The discussion is about rules for the default assignment operator.

In article <1992Apr23.223713.17511@microsoft.com>, jimad@microsoft.com (Jim ADCOCK) writes:
|> In which case objects with array members cannot be assigned to each
|> other since assignment is illegal on arrays?  I still believe this
|> issue needs to be cleaned up, although some claim otherwise.  At the
|> very least, "memberwise" assignment on array members should be defined
|> to mean "bitwise assignment" -- although that begs the question why fixed
|> length arrays are not assignable?

I think it's fairly clear what the rule is supposed to be, by extension
from the rule for assignment of structs in C.  Array members are copied
element-by-element.  If the array is an array of a class with an assignment
operator, you want element-by-element assignment.

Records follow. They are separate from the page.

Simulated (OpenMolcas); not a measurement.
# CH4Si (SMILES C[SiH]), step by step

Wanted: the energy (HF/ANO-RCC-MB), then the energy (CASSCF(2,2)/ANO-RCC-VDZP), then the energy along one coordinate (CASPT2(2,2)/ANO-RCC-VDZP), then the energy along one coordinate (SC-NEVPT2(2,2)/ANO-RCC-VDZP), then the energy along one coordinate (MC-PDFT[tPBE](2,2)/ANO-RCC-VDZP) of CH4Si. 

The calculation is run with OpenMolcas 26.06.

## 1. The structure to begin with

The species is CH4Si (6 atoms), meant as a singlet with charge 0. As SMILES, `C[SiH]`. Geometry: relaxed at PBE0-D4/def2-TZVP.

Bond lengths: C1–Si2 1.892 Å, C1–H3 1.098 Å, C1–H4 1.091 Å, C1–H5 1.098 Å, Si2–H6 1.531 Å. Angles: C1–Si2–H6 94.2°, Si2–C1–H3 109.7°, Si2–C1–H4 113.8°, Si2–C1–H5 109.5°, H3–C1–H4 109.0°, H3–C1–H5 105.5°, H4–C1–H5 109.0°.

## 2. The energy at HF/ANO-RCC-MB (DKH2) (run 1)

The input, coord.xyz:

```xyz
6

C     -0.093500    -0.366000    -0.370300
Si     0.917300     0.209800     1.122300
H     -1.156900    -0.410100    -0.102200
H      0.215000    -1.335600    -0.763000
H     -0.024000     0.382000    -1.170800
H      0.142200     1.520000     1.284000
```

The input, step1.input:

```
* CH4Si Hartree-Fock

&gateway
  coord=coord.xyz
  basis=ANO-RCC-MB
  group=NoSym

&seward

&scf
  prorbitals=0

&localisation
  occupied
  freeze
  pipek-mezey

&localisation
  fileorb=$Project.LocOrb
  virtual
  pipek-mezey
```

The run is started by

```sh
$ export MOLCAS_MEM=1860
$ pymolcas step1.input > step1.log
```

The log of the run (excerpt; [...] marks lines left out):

So the memberwise assignment rule is almost right: it just needs a minor
modification to document what's already done in practice for arrays to be
rigorously correct.

I think you know why fixed-length arrays aren't assignable, Jim; it's the
conversion to pointer that C does, so that

 int x[20], y[20];
 ...
 x = y;

doesn't work because "y" in this context is an int* const, the address of
y[0].

It seems to me that we might be able to fix this without breaking
compatibility with C, though, though I doubt if the committee could
be convinced to go along.  What if we did the conversion from array
to pointer in two stages: array-name -> reference, and reference -> pointer?
The idea is that arrays are passed to functions by reference, and there
is also a standard conversion from type "foo& y[n]" to type "foo*".
We can then pass an array to any function that takes a pointer argument
and have it work, and also permit array assignment and better type-checking
as well as having typedefs that use arrays, and templates where the argument
types are arrays, work correctly.  I don't think it would take that much
to make arrays a first-class type.

under the new rules, given the declaration

void func(int array[23]);

it wouldn't be legal to pass an int* to this function.  But if the
declaration were

void func(int *p);

or

void func(int array[]);

use of an int* OR use of an array would be legal (formal array arguments
of unspecified size would be considered to be pointers).  However, arrays would
be passed by reference by default; to say otherwise would break lots of
existing programs.

The only programs that would break would be those that declared a specific
size for a formal array parameter and then proceeded to pass arrays of
a different size to the function.  I don't think this would be very many.
Conversion of such programs would be easy: just delete any sizes.

Code like the following:

 char buf[BUFSIZE], *currentChar;
 currentChar = buf;

would still work the same way, because of the standard conversion of
array-name to pointer-to-first-element.  But this would now be a conversion
that loses information, like assigning a derived class pointer to a base
class pointer.  The information would not be thrown away in contexts where
this is not necessary.

To be more formal about this: what if an array of N elements of type Foo
were exactly equivalent to

 class Foo_N {
  Foo data[N];
 public:
  operator Foo*() { return data;}
  Foo& operator[](int i)
  { // compile-time range check: i in [0:N-1]
    // no run-time range checking
   return data[i];
  }
 };

with assignment operator that copies each element?  There may be other
things I haven't thought of.

It's too bad that it's too late to permit arrays to be passed by value,
but I rarely pass large objects by value anyway.  We could permit
arrays to be returned by value, perhaps, but that's assymmetrical.


--
Joe Buck jbuck@ohm.berkeley.edu

In article <t7tqsINNke8@agate.berkeley.edu> jbuck@forney.berkeley.edu (Joe Buck) writes:
|I think you know why fixed-length arrays aren't assignable, Jim; it's the
|conversion to pointer that C does, so that
|
| int x[20], y[20];
| ...
| x = y;
|
|doesn't work because "y" in this context is an int* const, the address of
|y[0].

Indeed this is what C does.  Its not what C++ does.  C++ only implicitly
coerces from an int[20] to an int* in situations that demand an int*.
Otherwise the int[20] remains an int[20].  Therefore, it would seem that
C++ could allow the assignment between x and y.